Greek pensioners Athens
A pensioner with a priority ticket queues for his pension at a National Bank branch in Athens, Greece Alkis Konstantinidis/Reuters

European markets were lifted on 13 July by the announcement of a deal to provide debt relief to Greece after all-night negotiations at an emergency summit.

But investors must "prepare for more ups and downs", said Mike van Dulken, head of research at Accendo Markets. "Parliamentary approval [is] still required in Athens and across the eurozone," he said of the proposed €35bn (£25bn, $39bn) relief package.

It is the third relief package that has gone to the country. Final negotiations and a mandate are still to be agreed by end of the week. "The initial relief rally has already been checked by [the] need for concrete agreement/approval on finer details," said Van Dulken.

In the immediate wake of the announcement, London's FTSE 100 rose 0.80% but cooled quickly to sit at 0.70%.

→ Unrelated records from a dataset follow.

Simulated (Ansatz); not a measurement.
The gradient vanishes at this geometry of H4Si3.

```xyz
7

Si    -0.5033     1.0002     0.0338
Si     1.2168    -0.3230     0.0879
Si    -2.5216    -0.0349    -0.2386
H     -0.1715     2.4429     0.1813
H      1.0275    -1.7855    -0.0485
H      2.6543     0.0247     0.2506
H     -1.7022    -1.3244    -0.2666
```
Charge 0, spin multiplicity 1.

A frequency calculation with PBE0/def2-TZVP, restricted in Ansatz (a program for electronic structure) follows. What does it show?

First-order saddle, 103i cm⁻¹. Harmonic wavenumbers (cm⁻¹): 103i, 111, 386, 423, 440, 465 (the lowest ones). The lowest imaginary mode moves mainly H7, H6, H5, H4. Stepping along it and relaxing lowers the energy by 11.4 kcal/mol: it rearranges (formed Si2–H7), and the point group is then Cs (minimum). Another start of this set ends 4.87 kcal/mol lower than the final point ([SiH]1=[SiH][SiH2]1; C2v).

Other European indexes saw greater gains, with the German DAX Index increasing 1.51% and the French CAC 40 Index gaining 2.04%. Both countries' banks hold the largest amount of Greek debt.

In the past, roughly 65% of the loans to Greece have gone to interest payments, maturing debt, and domestic bank recapitalisation with the country's creditors.

A lack of debt write-off of the €300bn owed or reprofiling of that debt means "we are likely just kicking the proverbial can a few years further down the road", said Van Dulken.

"There is no long-term future for the eurozone," said analyst Marc Ostwald of ADM Investor Services on the topic of the current plan. He called the deal worse than "the 1919 Treaty of Versailles", which hampered the growth of Germany's economy after the First World War and paved the way for the rise of fascism.

European Council President Donald Tusk cast the agreement in another light. He said: "Leaders have agreed in principle that they are ready to start negotiations on an European Stability Mechanism programme, which in other words means continued support for Greece."

"Another agreement to make an agreement," Van Dulken added. "Oh joy".